Which makes one wonder how in hell we got stuck with pulseaudio and systemd! :-)
Yeah, it's me. again. I hope the mods let this through, because I wrote this after-the-fact after I monologued it in the IT office, to much laughter and knee-slapping of my cow-orkers. Co-workers? Cowork-ers? What the hell is a cowork? And who the hell would ers it? Sounds suspect to me. The sort of suspect that requires darkness, a deserted alley, a $50 bill, and a confused hooker. *note to self*
Anyway, I hope the censors give this a pass, because it's Thanksgiving, it's about Linus, and at least 2 other people at my job thought it was funny. Unfortunately, it's a tad strong-worded, obscene, and derogatory. Pretty much like any Linus outburst that makes the news. Forgive me, for I have sinned. I'll say my ten Hail Marys and slam my hand in the vestibule door five times. Amen. And I tried really hard not to type the F-bomb, but we all know Linus uses it a ton.

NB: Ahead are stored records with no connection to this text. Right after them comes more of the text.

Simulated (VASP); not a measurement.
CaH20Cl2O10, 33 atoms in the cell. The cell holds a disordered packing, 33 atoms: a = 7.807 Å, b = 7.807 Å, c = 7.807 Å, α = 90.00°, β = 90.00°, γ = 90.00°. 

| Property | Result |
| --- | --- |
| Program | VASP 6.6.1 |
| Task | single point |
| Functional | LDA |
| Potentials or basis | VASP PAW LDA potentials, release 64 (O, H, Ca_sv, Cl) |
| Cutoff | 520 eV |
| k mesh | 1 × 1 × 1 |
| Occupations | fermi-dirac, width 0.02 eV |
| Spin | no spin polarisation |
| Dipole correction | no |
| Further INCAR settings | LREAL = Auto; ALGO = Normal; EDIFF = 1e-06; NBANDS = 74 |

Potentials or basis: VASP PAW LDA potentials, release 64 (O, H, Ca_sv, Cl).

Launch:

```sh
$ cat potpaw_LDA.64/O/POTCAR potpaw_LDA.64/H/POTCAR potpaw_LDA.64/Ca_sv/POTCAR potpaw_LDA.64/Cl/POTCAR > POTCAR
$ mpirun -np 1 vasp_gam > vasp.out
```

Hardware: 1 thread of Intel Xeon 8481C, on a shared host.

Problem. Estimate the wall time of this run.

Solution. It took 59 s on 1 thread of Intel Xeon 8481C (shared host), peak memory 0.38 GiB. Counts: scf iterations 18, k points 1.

*my personal idea of what goes through Linus's head. Alcohol may or may not have been involved in thinking this up*
<Linus's Mind on the latest kernel-panic mess>
ARE YOU FSCKING KIDDING ME?
WHERE ARE MY SWIM TRUNKS?
ARE YOU FSCKING MORONS? SURE, LET'S KILL *EVERYTHING* OFF IF SOMETHING MISBEHAVES! *THAT* MAKES THE USERS HAPPY! IT'S NOT LIKE THEY ARE *USING* THAT SERVER OR ANYTHING!
WHERE ARE MY GODDAMN SWIM TRUNKS? FSCKING HELL!
WHAT THE SHIT! YOUR CHANGE WRECKS SO MUCH SHIT YOU HAVE TO HAVE 'PLAN B' ON-HAND FOR IT!??!?! YOU WANT TO PEDDLE THE 'MORNING AFTER PILL' TO USERS WHO UPGRADE? DID YOU FSCK THEM THAT BADLY?
WHERE THE FSCK ARE MY SWIM TRUNKS!??!?!?!??!?!?!
JESUS-FSUCKIN-CHRIST-ON-A-POGO-STICK-FSCKING-MOTHER-MARY, WHAT PART OF 'THOU SHALT NOT BREAK SHIT' IS UNCLEAR, YOU FSCKING HEATHANS?
maybe I already packed them.....let me check......
CAN I NOT ENJOY A FSCKING VACATION AWAY FROM YOU INBRED, MOUTH-BREATHING, GLUE-EATING, SISTER-FSCKING, IGNORANT, GOAT-HUMPING, BANJO-PLAYING R&TARDS FOR EVEN *ONE* FSCKING DAY?
GODDAMNIT I SWEAR I WILL STOP THE EARTH'S ROTATION UNTIL MY SWIM TRUNKS ARE FOUND! damn... do i even own swim trunks?
*YES* *I* *AM* *A* *GOD*. Consider the fact that you're ranting about me on your android phone, or iPhone, they both run Linux. Being that it's thanksgiving and all, and your lazy ass isn't at work, working. Like you should be. Meanwhile, this God wants a private beach and a dozen Singapore Slings so I can forget about the dumbass shit the devs just did. Consider this a brief respite from my usual acrid retorts, because I'm relaxing in a chair, and lazily thinking up new retorts for you ret@rds that piss me off. Because you all are feeble minded and can't think things through. And you insist on pushing broken shit forward into new releases. Fix. Your. Broken. Shit. While I sit here drinking my drink. In my swim trunks.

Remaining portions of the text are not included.